[LLVMdev] [lld] ARM/Thumb atom forming

Wed Dec 24 01:09:34 PST 2014

Hi guys,

I'm working on ARM architecture support for lld.
I faced the problem with ARM/Thumb symbols described below.

ARM ELF Reference specifies that symbols addressing Thumb instructions
have zero bit of st_value field set (see 4.5.3).
General ELF Reference says that st_value holds virtual address offset
from the beginning of the section
for executable files and shared objects (see Chapter 4 - Symbol Values).

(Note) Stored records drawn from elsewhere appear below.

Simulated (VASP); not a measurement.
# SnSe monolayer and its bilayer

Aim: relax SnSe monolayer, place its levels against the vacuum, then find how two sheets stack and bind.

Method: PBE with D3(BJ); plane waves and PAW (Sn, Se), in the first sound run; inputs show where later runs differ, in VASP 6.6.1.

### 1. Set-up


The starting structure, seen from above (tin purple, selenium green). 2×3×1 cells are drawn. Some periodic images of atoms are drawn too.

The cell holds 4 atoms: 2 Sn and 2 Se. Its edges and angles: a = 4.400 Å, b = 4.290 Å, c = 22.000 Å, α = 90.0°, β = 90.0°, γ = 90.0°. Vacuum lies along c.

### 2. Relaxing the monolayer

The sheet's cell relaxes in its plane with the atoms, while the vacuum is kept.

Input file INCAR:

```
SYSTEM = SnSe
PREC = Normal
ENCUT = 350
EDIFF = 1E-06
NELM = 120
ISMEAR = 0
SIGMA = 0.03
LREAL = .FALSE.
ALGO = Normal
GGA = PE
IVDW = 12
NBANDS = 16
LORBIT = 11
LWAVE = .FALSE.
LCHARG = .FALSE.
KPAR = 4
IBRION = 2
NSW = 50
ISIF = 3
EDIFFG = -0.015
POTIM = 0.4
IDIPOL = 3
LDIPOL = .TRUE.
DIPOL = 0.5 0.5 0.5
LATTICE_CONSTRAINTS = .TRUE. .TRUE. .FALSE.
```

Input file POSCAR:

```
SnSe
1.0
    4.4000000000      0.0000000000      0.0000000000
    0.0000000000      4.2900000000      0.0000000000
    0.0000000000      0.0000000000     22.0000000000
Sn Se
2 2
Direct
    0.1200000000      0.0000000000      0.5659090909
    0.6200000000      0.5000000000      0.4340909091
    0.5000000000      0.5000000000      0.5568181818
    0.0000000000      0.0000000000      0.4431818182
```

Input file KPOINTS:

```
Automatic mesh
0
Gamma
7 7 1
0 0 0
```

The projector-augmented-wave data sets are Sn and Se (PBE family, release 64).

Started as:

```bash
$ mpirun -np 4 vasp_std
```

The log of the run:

When atoms are created in ELFFile::createAtoms, their content size and
content data, and their addresses are formed using st_value.
Since st_value has zero bit set for symbols addressing Thumb
instructions, corresponding atoms' addresses are always
one byte ahead of real values.
Content size and, therefore, content data may also be wrong for both ARM
and Thumb symbols depending on their order (see ELFFile::symbolContentSize):
when content size is calculated, it takes the difference between offsets
of two adjacent symbols, and if one of them is Thumb, and the other is not,
the resulting value will be one byte smaller or one byte larger than
expected.
Therefore, atom's content data is also malformed since it uses given
miscalculated content size value.

Such a wrong behavior results in:
- situations when the very first instruction of an atom has the first
byte set to zero
(if there's a gap between previous atom and the current, the initial
instruction's first byte is skipped)
- situations when the very first instruction is split between two atoms
(the right atom which should hold the instruction, and the
previous one, which "stole" the very first byte of the initial instruction)

Is there a way to override this behavior so that both ARM and Thumb atoms
formed correctly, and that I can distinguish between them in the later 
stages
for proper relocation calculations?

Regards!